Saturday, April 16, 2011

What Swan will say budget night - Growth has sunk to 2.25%

The Age
It's getting worse by the week

Rapidly deteriorating budget forecasts show Australia’s economy hit far worse by the January floods and cyclone and Japan’s tsunami and nuclear disaster than previously believed.

When Treasurer Wayne Swan rises to his feet to deliver the May 10 budget he will announce forecast growth this financial year of just 2.25 per cent, far lower than the 3.25 per cent forecast in the November budget update and well below the 2.5 per cent tossed around informally in budget meetings just weeks ago.

The downgrade wipes around $13 billion off Australian production.

The crumbling growth further pressures Mr Swan to find budget cuts with immediate effect to offset revenue losses that will be felt in 2011-12.

Around half of the one percentage point hit to growth flows this financial year from Cyclone Yasi and the run of floods.

An earlier Treasury briefing seen by The Age said the floods would wipe six billion off gross domestic product from lost coal production alone. Many mines were still unusable and it was “yet to be determined when mine production will be restored to full capacity”.

The Australian disasters are expected to wipe 0.5 percentage points from economic growth this financial year, possibly sending March quarter growth backwards.

“With already patchy growth in some sectors, the impact could lead to flat or even negative growth in the March quarter, although there is likely to be a rebound in the June quarter,” the March minute reads.

The new more negative assessment adds in an extra 0.25 per cent hit to economic growth from Japan’s earthquakes and tsunami...
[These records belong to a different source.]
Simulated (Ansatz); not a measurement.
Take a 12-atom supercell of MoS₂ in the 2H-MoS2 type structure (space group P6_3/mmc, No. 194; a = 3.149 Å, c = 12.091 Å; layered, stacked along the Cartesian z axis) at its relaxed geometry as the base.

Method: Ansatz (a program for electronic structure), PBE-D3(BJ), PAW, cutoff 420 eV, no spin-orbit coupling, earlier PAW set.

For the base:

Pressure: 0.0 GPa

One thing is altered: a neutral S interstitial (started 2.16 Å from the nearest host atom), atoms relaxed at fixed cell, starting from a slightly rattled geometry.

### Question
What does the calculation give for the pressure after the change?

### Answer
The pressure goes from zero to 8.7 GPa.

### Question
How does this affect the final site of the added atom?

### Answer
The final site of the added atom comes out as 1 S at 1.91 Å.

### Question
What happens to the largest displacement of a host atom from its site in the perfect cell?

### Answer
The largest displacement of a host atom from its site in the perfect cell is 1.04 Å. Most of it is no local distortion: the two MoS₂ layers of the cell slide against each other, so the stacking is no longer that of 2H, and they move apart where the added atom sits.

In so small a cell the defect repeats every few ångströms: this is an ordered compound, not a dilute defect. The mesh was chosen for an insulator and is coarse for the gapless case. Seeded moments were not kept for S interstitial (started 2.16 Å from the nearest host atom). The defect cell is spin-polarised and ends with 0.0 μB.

In addition Treasury has told Mr Swan the non-mining economy is weaker than foreseen.

Consumers are saving and paying down debt rather than spending as had been expected in the November budget update. Mr Swan has been told every component of retail spending is growing below its long-term trend.

The 105 US cent Australian dollar is hurting both exporting and import-competing industries in more deeply than anticipated in the November update which assumed a long term exchange rate of 98.5 US cents.

Borrowing by business is sliding in a way not expected, slipping 1.7 per cent in the past year harming both financial firms and the construction sector. Non-residential construction is languishing around 30 per cent below pre-crisis levels.

Speaking in Washington where he is attending international meetings Mr Swan defended his determination to return the budget to surplus by 2012-13 saying he could do it “without choking off the economic recovery”.

“The early years of the budget will bear the brunt of the natural disasters,” he said. “But these events have not knocked our economy off course.”

The new Treasury forecast puts Australia’s economic growth down towards the bottom of the international pack.

This month’s International Monetary Fund forecasts for 2011 had United States growth of 2.3 per cent, UK growth of 2 per cent, and Japanese growth of 1.5 per cent.

The downgraded forecast relates to only the current financial year. Mr Swan has been told the 3.73 per cent growth forecast for 2011-12 remains on track and could even be revised up.

Budget forecasts are continually revised in the weeks leading up to budget night as new information becomes available. The 2.25 per cent growth forecast for this financial year is firm, but the outlook for future years will continue to be revised over the next three weeks.